I understand that this is typical normal 2 year old behaviour but I think its more the point the mother sat back and watched her son do this, a child isn't going to know their not supposed to hit and push other kids unless their told if you let them get on with it and hit push whoever they want then they'll think that behaviour is acceptable which could potentially have them grow up to be bullies as they haven't been told hitting and pushing is wrong. So personally I do feel the mother of the boy should have said something to her son rather then watch him and let him feel that it's ok.

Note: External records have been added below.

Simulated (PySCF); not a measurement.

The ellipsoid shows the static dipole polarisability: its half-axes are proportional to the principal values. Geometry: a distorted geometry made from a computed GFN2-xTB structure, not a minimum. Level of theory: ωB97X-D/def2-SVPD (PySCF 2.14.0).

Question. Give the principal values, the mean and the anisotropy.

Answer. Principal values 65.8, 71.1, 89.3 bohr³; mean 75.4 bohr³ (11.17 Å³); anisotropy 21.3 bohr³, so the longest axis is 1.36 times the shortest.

I can imagine 2 and 3 years being a difficult age and you can't stop your child from snatching, hitting, pushing etc. but all that behaviour needs addressed as and when they do it so they realise its wrong. I don't think anyone's trying to say that some 2/3 year olds are big bullies etc. it was just how she felt when her son got hit with the ball she felt her son had been bullied just like I felt my daughter had been bullied when she got pushed over its just a feeling and it can break your heart watching your child being hurt by another and the mother not doing anything about it.
 
Absolutely the mother wasn't parenting her child I personally always wade in. It was the language directed at the child that upset me
 
Gah theres always a bully child at these places!! There was one going around pushing people over and I saw poke one girl in the eye very hard and deliberately. One Mother came rushing over to her childs rescue and she was very forceful with the boy she tore him off her girl and told him off quite vociferously. Good for her. The Mother was sat way at the back, on her phone and stuffing her face, she didnt get off her arse once the whole time I was there, 2 hours. Her son cant have been older than about 3 and a half, too young to be left to get on with it on his own for the whole time in my opinion.
 
I've just skimmed but these threads really are making me sad let me say it loud and clear
TWO YEAR OLDS ARENT BULLIED OR BRATTS!!

Seriously I just want to say just you wait!!! Maybe it's time to move up to the kid section as the language people use to describe tiny kids is really getting on my nerves!!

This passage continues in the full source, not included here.